In a Case of First Impression, the Ninth Circuit Begins to Unravel the Mystery of When a Claim to Enforce a Rescission Request under TILA May be Time-Barred

To effect rescission of a loan under TILA, the borrower must notify the lender of her intent to rescind within three days, or if required disclosures are not given, three years of the loan’s consummation date; but the borrower need not bring a lawsuit to enforce its rescission request within that three-year period. TILA does not specify when the borrower must bring the enforcement lawsuit.

So, to what limitations should a borrower, her lawyer, and the court look when the borrower has not brought the rescission suit within the three years? “Without a statute of limitations in TILA, courts must first borrow the most analogous state law statute of limitations and apply that limitation period to TILA rescission enforcement claims.” Id. at *1. “Only when a state statute of limitations would ‘frustrate or significantly interfere with federal policies’ do we turn instead to federal law to supply the limitations period” to look for an analogous statute of limitations. Id. at *4.

In the case at issue, the borrower, a resident of Washington state, effectively rescinded his loan but no steps were taken to wind up the loan by the bank for several years. When the bank started a foreclosure action, the borrower filed his rescission enforcement action. The Ninth Circuit reasoned: “An action to rescind that loan (under TILA or otherwise) arises out of that written [loan] agreement. Because TILA rescissions necessarily require a contract to be rescinded, contract law provides the best analogy and we adopt [Washington’s] general contract law statute of limitations.” Id.

While this reasoning seems straightforward and generally applicable beyond Washington, to California loans for example, there is a distinction between California and Washington law that may possibly make a difference to some judge in the future. As the Ninth Circuit noted, Washington’s general contract law’s six-year statute of limitations “would actually further TILA’s purpose, which is to protect consumers from predatory lending practices and promote the informed use of credit.” Id. But in California, while Code of Civil Procedure Section 337 provides a four year general contract statute of limitations for actions to rescind a written contract, “the time begins to run from the date upon which the facts that entitle the aggrieved party to rescind occurred.” CCP §337(3).

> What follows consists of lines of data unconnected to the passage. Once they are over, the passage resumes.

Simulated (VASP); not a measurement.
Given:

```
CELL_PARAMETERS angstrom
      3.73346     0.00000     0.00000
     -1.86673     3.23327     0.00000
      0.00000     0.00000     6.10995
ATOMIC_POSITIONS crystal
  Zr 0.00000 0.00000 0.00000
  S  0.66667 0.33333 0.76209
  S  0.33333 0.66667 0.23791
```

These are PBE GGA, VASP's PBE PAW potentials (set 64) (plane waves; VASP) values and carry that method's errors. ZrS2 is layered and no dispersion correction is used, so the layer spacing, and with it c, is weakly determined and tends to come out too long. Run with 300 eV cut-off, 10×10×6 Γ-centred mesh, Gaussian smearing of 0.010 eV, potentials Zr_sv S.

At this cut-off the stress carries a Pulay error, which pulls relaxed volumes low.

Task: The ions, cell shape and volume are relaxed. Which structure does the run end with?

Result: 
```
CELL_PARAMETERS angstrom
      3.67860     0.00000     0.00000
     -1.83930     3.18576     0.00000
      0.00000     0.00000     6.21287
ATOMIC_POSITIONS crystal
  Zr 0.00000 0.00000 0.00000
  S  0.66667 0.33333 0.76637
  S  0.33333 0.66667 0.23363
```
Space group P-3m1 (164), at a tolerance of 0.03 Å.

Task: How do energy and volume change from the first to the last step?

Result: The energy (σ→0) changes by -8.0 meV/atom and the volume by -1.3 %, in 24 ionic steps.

Generally, under TILA, the date upon which the facts that entitle the aggrieved party to rescind occurred is the date on which the loan was consummated and the lender failed to give the required disclosures. If CCP § 337’s trigger were applied, a borrower who gave the lender notice of rescission under TILA just within the three year deadline would have a year after that notice to file suit to enforce the rescission request. Would that timetable sufficiently further TILA’s purposes of protecting consumers from predatory lending practices and promoting the informed use of credit? It seems reasonable to conclude that it would. A year provides the borrower with plenty of time to determine the status of rescission and sue for enforcement, given the lender is required by TILA to effectuate rescission within just twenty days of receiving the rescission notice, by tendering the property or its reasonable value to the borrower. Id. at *3; 15 U.S.C. § 1635(b).